Would it be possible for you to use the term "descriptive" instead of "objective"? The latter has several different meanings, and it can be unclear as to which is meant.

Otherwise, I'm liking your posts on ethics. I think that DU provides a very good description of the ethical landscape. Of course, it specifies no particular moral system.

Anonymous said...

Although, you do describe DU with the phrase "discourage desire thwarting". I can understand DU as a descriptive, meta-ethical theory, but I haven't been able to comprehend how one gets normativity out of it.

Martin Freedman said...

Hi Mark C.

Yes objective is overused I prefer empirical BTW. Note that I do try to define it as I use it as in the last paragraph. A blog post on this soon :-)

Anyway see Are there ethically substantive principles? - my previous post for an initial analysis of the naturally prescriptive elements of DU. Specifically I would call this Desire Fulfillment Virtue Consequentialism, yes DU is simpler to say :-)
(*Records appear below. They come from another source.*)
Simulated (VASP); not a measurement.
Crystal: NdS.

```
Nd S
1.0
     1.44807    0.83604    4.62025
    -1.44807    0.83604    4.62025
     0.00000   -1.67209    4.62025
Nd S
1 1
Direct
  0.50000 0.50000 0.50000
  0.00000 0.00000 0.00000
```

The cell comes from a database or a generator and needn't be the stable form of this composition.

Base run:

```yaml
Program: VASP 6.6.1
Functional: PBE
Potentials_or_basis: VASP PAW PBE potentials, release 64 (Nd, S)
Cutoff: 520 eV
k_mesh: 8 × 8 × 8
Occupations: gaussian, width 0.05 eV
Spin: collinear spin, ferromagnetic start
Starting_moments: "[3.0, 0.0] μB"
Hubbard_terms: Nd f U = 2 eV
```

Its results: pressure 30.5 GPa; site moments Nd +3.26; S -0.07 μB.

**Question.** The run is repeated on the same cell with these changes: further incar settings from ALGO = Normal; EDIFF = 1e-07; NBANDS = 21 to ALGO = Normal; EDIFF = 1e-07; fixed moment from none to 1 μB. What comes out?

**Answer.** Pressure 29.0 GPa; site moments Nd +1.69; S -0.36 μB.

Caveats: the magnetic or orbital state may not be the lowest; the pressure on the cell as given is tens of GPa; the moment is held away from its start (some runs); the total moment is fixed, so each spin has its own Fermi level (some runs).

I do not like calling this utilitarianism if you check my first post on A Brief Introduction to Desire Fulfillment on my point over "demographic bias".

Martin Freedman said...

Hi Mark C.

I would like to add that as a theory of value one refers to desires which are the value generating or imposing capacities of human agents.

However this is a description of certain prescriptions - that exist - and therefore also a theory of prescription. Since if a theory of prescription is about "reasons to act" , well here desires are the (only) reasons to act.